I was making dinner last night and started thinking for some reason about I Think We’re Alone Now, which is pretty much a perfect piece of pop songwriting art. I was not, by the way, making apple pie.
I put on a Tommy James and the Shondells greatest hits album, and they had many of them. But this is the one that surprised me. I’ve heard it way too many times, but it still sounds old and new, out of control and perfectly modulated, fresh and a part of my history. I’m not arguing it’s better than I Think We’re Alone Now or Crystal Blue Persuasion or even the very lovely Mirage, but this is a very funny and real corner of rock history that deserves some love.
Gene’s post of the Brothers Johnson on Facebook led me to this Rufus with Chaka Khan track, which I adored back in the day when it was new. This is all modulation and anticipation, the beat is slowed and crawling, and Chaka revels in the suspense.
I count this as an example of the most serious and amazing sounds released and people got it. Art and the godhead mix.
I loved this tune when I was 12. I bought the 45. What I didn’t know is that on the album, the American Breed covered Allen Toussaint’s Lipstick Traces, a recording that doesn’t seem to be on YouTube. Bend Me Shape Me has a great drum pattern, but the song is really made up of all sorts of hooky elements, like the hand claps and the inserted horns. I’m not sure without the frippery there’s that much there. But pop songs are frippery. Plus this video is a goof.
This tune has always been one of my favorite early Rolling Stones songs. It only appeared on Got Live If You Want It!, where a studio track was overdubbed with screaming girls, until the More Hot Rocks greatest hits album was released. Turns out it was written by Allen Toussaint.
The song was originally released as a B-side to Benny Spellman’s Lipstick Traces (on a cigarette), both tunes credited to Naomi Neville (Toussaint’s nom de pop–and also his mother’s name).
Found this clip from the Love for Levon benefit concert. Allen Toussaint with the Levon Helm Band and Jaimo. A tough version of one of my favorite songs from The Band.

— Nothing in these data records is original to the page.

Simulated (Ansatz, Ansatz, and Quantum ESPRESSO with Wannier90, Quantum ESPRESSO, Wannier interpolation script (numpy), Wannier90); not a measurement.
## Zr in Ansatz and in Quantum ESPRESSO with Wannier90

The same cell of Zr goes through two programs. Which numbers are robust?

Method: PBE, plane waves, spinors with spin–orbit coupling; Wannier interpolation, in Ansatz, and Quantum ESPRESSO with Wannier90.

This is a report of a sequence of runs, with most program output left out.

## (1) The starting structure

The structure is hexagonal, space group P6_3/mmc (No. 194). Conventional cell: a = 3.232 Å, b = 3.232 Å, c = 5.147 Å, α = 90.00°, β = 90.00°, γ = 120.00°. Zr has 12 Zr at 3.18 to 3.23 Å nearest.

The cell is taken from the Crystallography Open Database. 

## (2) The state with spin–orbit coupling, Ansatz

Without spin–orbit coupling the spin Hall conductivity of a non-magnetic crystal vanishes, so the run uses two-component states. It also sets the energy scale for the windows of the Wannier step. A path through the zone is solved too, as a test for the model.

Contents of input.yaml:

Around the time the Dolls and Springsteen were going for stardom, Elliot Murphy was the darling of Andy Warhol’s Interview magazine, which didn’t lack for cachet because of that whole Velvet Underground thing.
One day when I was in high school I was in New York City for some unremembered reason, and I was on the Long Island Railroad headed home reading Interview, a feature about Elliot Murphy, and I look up and there on the danged LIRR car is Elliot Murphy, wearing a neon blue (aqua) feather jacket, like a true rock star, with hangers on (friends) and everything. On the Long Island Railroad! Though I’m not sure the record was even out yet, which may explain something.
Murphy didn’t endure nor soar the way the Dolls and Springsteen have. I don’t have a theory why. He seemed very delicate and kind of made up on the train. Aquashow was a good album, but careers get derailed in many ways. Stardom selects in reverse. Many aspire and a few survive the gauntlet.
In any case, Murphy didn’t stop. Here’s a version from a live show in Italy in 2006. No longer innocent nor callow.
I like the Roberta Flack version, which is direct and simple. But apparently Ewan MacColl, who wrote the song, thought it was too pop.
It is pop, it has strings, which is why it was a big and deserved hit.
There is a new album of Ewan MacColl covers out. A tribute album, as it were. He was a giant of the Englishy folk scene of the 50s, and married Pete Seeger’s sister to boot. He claimed their version of this song was the best, stripped down and weird, but he’s wrong (though to be fair he died before Johnny Cash recorded his version).
For the record, here’s the lovely Roberta Flack version, which is also better than MacColl’s.
I was at dinner with some friends the other night, when talk turned to Elvis Costello’s new book, Unfaithful Music & Disappearing Ink. Many people there that night claimed fandom, but I think I won with my story of being at the first show at the Bottom Line, standing on our chairs so we could look over the fucking piano, and telling the bouncers to go to hell, since we didn’t want to look in the stupid mirror they had for those of us in our blocked seats.
I also told the story of hanging at the bar with Joey Ramone, talking about just how sucky the Tuff Darts (opening act) were.
But then I told the story of seeing Costello and the Attractions on Saturday Night Live, and I got the whole story totally wrong. In my head, the label wanted Elvis to play Allison, and he instead played Radio Radio.
But the clips are clear. He was scheduled to play Less Than Zero, a track about British fascist Oswald Mosely, and who could know it would later become a Bret Easton Ellis post teen drug romp novel and movie, but played instead the insolent and immature but uberly catchy Radio Radio.
For this, Lorne Michaels or NBC, I’m not sure which, banned Costello from NBC shows. Wow.
But on the 25th anniversary of SNL, Costello was back, recreating the moment (equally awkwardly) and played Radio Radio with the Beastie Boys. It’s cool, and I think shows just how tight the Attractions were.
I heard this on the radio this morning while parking the car. Hammond Jr. was the guitarist in the Strokes, and he also plays keyboards and writes songs.
The video for this song is opaque and diminishes the tune, I think, so ignore it, but as a commenter on YouTube says, this is like the Strokes with a different vocalist. That’s something to like. As is the chorus, which is big and bountiful.